Caveat requests are now registered without checking for
grant
01 March 2012
In an unannounced change of policy, some
probate registries are now routinely entering caveats onto a
probate application without checking whether a grant has already
been issued.
The new practice first emerged two months ago,
when a practitioner applied to enter a caveat at the Ipswich
registry. She discovered that the registry's policy is now to enter
the caveat regardless of whether a grant has already been issued,
and then notify the applicant that the caveat is in place.
Under the traditional practice, the registry
clerks would have searched their records first. If the search
showed probate had already been granted, they would then ask the
applicant if she wished to withdraw the caveat application and thus
save the fee (GBP20 for six months' protection).
Ipswich is one of England's most popular
registries, receiving about 20,000 probate applications a year,
mostly from professionals. But the policy is thought to be general,
though there has apparently been no attempt to publicise the new
rules because they are internal to the probate registries.

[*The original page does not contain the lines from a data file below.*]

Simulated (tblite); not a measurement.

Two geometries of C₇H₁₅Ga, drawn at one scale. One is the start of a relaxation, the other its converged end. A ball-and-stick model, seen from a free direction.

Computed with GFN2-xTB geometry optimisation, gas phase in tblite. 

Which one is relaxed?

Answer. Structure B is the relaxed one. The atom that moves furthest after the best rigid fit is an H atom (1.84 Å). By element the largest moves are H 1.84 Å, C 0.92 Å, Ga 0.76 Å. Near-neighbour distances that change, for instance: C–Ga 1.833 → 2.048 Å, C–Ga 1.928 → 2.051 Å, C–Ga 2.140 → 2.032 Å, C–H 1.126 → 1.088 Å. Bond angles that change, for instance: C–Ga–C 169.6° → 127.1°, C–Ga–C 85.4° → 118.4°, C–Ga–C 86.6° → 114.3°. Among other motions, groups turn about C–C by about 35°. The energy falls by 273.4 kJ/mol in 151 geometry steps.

The motive appears to be at least partly
budgetary, in that it saves registry officials the trouble of
searching the record and calling the applicant when a grant turns
up. But the new rules may mislead a practitioner in a contentious
probate case into believing that no grant has been issued, and that
they can contact the other party to try to negotiate a
settlement.
Simon Leney, of law firm Cripps Harries Hall,
and a member of the executive committee of the Law Society's
private client section, commented that the new system is "an
unsatisfactory state of affairs and a recipe for claims against
solicitors handling will disputes". He intends to ask the Probate
Registry to introduce some degree of risk management into the
procedure.
In the meantime practitioners applying for a
caveat should enclose a request for a search as well, with a
covering letter making it clear that the caveat is only to be
entered if the search shows that no grant has yet been issued.